In order to save everyone the hassle of asking me what I have planned for New Year’s Eve, I will just say here that I have no plans for New Year’s Eve. But my planlessness is intentional, on purpose, and planned, so don’t cry for me, Argentina. (You either, Peru.) No, I have no plans, and yes, we have no bananas (actually, I think I do have one, but I’m not sure), but that’s the way I want it, and that’s the way it’s staying.

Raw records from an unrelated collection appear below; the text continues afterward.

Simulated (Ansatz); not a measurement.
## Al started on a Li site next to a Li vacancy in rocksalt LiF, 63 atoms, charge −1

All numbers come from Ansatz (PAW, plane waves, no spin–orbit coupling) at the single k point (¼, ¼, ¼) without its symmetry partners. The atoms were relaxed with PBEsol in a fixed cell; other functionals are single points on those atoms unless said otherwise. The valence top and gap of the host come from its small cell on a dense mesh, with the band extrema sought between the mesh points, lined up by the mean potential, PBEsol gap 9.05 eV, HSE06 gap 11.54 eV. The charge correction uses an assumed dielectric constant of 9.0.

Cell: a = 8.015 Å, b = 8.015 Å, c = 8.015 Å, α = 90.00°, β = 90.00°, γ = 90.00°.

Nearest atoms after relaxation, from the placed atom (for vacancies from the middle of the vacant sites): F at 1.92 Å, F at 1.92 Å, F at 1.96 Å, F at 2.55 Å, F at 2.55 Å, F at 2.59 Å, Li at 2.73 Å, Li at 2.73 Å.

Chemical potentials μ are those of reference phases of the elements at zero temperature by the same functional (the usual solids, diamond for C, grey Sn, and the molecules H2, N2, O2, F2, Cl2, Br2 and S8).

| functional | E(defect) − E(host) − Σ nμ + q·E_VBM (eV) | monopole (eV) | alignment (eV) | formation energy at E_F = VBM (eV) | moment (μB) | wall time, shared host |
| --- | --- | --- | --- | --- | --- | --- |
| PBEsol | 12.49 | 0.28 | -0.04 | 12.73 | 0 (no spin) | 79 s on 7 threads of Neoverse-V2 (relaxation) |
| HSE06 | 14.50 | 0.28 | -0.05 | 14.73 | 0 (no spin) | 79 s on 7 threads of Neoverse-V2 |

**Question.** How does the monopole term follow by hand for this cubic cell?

I’m not going to a fancy dinner. Or a party. Or a club. I’m not getting dressed up all pretty-like. I’m not rolling up the rug and then cutting it. I’m not participating in any hooha, hullaballoo, or hanky-panky with the hoi polloi. And no matter how much Dick Clark begs and wheedles and cajoles and bribes me, I am absolutely not going anywhere near Times Square. The only ball I’m going to see is the one that Taxi plops on the sofa next to me in an attempt to engage me in a rollickin’ game of fetch. That’s it.
I just detest New Year’s Eve. It doesn’t matter where I spend it, either. I’ve spent it here, in Manhattan. And many a “there”, including, but not limited to, Spain, France, and Portugal (but can’t recall the specific cities [specificities?]). But location makes no difference: New Year’s Eve does nothing for me.
I’ve heard that whatever you’re doing when the clock strikes 12:00 a.m. and the ball reaches the ground, is what you’ll be doing for the rest of the year. One year I was — brace yourself — doing step aerobics (yes, it’s true!). Another I was on the phone with someone I couldn’t be with in person when he was with someone he didn’t want to be with (which is obvious, of course, given that he was on the phone). Another year I was having a picnic on a bed in Spain, gorging myself on all sorts of Spanish junk food delicacies. Those were the good times.
The worst celebration was when 1987 was forced out of the picture by 1988 and I was forced into Philadelphia by my then-boyfriend and a couple of our friends to have the time of our lives. Even before midnight, we were ready to leave, and wound up wishing we’d never left home in the first place. At midnight, I think I was complaining and pissed off. Which proved that yes, that whole thing about spending the next year the way you did at the stroke of midnight, is true.
It’s not that I don’t like that another year has passed. I don’t care. There’s nothing I can do about that. It’s just the desperation of the celebration that I detest. The forced cheer. The special deals (dinner and dancing, prix fixe, surrounded by pricks). The pressure to do something big and bold and spectacular, just because the planet completed another orbit around the sun.
Let’s just toss New Year’s Eve on top of the obligatory holiday compost heap and call it a night. Because that’s all it really is anyway.